On any Dividend Payment Date (as defined below) for which full dividends are not paid, or declared and funds set aside therefor, upon the Series D Shares and other equity securities designated as ranking on parity with the Series D Shares as to payment of dividends (“dividend parity stock”), all dividends paid or declared for payment on that Dividend Payment Date with respect to the Series D Shares and the dividend parity stock shall be shared:

·

first ratably by the holders of any such shares, who have the right to receive dividends with respect to Dividend Periods prior to the then-current Dividend Period, in proportion to the respective amounts of the undeclared and unpaid dividends relating to prior Dividend Periods; and

·

thereafter by the holders of these shares on a pro rata basis.

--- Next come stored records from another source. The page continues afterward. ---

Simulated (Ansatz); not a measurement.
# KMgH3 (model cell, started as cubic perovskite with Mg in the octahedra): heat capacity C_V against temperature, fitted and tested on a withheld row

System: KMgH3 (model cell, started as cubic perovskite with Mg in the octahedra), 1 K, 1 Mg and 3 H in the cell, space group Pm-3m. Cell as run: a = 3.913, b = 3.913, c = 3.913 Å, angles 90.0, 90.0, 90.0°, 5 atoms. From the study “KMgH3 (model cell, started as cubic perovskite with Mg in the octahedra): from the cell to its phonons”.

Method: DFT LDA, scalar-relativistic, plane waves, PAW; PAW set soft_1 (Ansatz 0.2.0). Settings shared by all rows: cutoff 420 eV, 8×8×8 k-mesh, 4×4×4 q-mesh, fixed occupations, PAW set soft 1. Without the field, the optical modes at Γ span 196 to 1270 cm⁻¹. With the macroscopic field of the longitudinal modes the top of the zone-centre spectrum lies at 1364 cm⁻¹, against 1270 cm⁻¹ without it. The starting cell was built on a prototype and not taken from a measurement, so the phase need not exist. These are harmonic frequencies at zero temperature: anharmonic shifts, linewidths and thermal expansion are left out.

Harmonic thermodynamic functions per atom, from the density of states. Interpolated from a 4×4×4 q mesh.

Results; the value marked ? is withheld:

We have agreed, in the Articles of Amendment to our Amended and Restated Articles of Incorporation establishing the terms of the Series D Shares, not to issue preferred stock having dividend payment dates that are not also Dividend Payment Dates for the Series D Shares.

Subject to the foregoing, such dividends (payable in cash, stock or otherwise) as may be determined by our board of directors (or a duly authorized committee of the board) may be declared and paid on our common stock and any other stock ranking equally with or junior to the Series D Shares from time to time out of any funds legally available for such payment, and the Series D Shares shall not be entitled to participate in any such dividend.

Dividends

General

Dividends on the Series D Shares are not mandatory. Holders of Series D Shares, in preference to the holders of our common stock and of any other shares of our stock ranking junior to the Series D Shares as to payment of dividends, will be entitled to receive, only when, as and if declared by our board of directors or a duly authorized committee of the board, and only out of assets legally available for the payment of dividends under Wisconsin law, non-cumulative cash dividends at a rate per annum equal to 5.375%, applied to the fixed liquidation preference of $1,000 per share (equivalent to $25 per depositary share). Dividends on the Series D Shares are payable quarterly in arrears on the 15th day of March, June, September and December of each year (each, a “Dividend Payment Date”), with respect to the Dividend Period, or portion thereof, ending on the day preceding the respective Dividend Payment Date. A “Dividend Period” means each period commencing on (and including) a Dividend Payment Date and continuing to (but not including) the next succeeding Dividend Payment Date, except that the first Dividend Period for the initial issuance of Shares commenced upon (and included) the date of original issuance of the Series D Shares. If additional Series D Shares are issued at a future date, the first Dividend Period for such Series D Shares will commence upon (and include) (i) if the Series D Shares are issued on a Dividend Payment Date, the date on which the Series D Shares were issued and (ii) if the Series D Shares are not issued on a Dividend Payment Date, the most recent Dividend Payment Date preceding the date on which the Series D Shares were issued.

Dividends will be paid to holders of record on the 15th calendar date (whether or not a Business Day) before such Dividend Payment Date or such other record date not more than 60 days nor less than 10 days preceding such Dividend Payment Date and fixed for that purpose by our board of directors or a committee thereof in advance of payment of each particular dividend. The corresponding record dates for the depositary shares are the same as the record dates for the Series D Shares. As used in this section, “Business Day” means each weekday on which banking institutions in the City of New York are not authorized or obligated by law, regulation or executive order to close.

The dividend payable per Series D Share for any Dividend Period is computed on the basis of a 360-day year consisting of twelve 30-day months. If a Dividend Payment Date is not a Business Day, the applicable dividend will be paid on the first Business Day following that day without adjustment.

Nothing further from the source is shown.